(Debuted July 22, 1989, Peaked #52, 9 Weeks on the Chart)
During the summer of 1989, I was still 16 years old and about to start my senior year of high school. And when it came to music, I was fairly open to stuff that took me away from the Top 40 material my girlfriend liked (yes, she was a fan of New Kids on the Block). My male friends liked hard rock, and when I was alone I tended to raid my parents' record collection for older material, listened to different radio stations and late at night I watched 120 Minutes and Post Modern on MTV. Those shows introduced me to this song.
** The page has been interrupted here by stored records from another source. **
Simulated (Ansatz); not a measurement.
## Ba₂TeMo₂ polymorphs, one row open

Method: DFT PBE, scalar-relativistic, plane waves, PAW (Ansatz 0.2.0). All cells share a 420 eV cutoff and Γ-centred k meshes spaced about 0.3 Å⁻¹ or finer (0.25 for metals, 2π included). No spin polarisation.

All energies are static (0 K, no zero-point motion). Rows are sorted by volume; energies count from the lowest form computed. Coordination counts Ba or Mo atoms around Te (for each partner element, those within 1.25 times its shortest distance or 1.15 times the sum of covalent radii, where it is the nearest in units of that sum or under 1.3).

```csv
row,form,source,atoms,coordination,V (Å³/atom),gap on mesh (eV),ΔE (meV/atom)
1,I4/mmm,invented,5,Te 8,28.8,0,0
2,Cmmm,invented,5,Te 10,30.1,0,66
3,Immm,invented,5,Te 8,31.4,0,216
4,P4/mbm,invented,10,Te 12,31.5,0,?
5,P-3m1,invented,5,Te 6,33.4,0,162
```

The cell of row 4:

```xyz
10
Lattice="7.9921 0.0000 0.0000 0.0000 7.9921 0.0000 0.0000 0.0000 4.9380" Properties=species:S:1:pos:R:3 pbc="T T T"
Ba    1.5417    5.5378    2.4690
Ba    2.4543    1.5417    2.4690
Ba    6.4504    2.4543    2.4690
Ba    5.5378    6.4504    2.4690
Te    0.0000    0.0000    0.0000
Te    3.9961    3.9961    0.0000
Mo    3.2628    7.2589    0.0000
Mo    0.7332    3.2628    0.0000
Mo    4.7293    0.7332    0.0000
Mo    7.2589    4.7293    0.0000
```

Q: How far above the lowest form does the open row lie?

Kicking off with an acoustic guitar, the thing about the song that made me take notice was the lyric about getting through college and how it seemed (at least to my own ears) to be saying that it was all a formality. I was considering college at the time and that lines "I spent four years prostrate to the higher mind, got my paper and I was free" scared me a little
Today, I'm well beyond the college years (and served in the military before I went to the State U. of New York) and understand that the song continued beyond that. Now I see the song as a message that life is a series of roads, and everybody needs to navigate their own. The key lyric for me now is "there's more than one answer to these questions pointing me in a crooked line," and there really is no definitive "doctor," "mountain," "fountain" or anything that will provide one. That's what the song means to me now: Life is a journey, and you need to set your own course.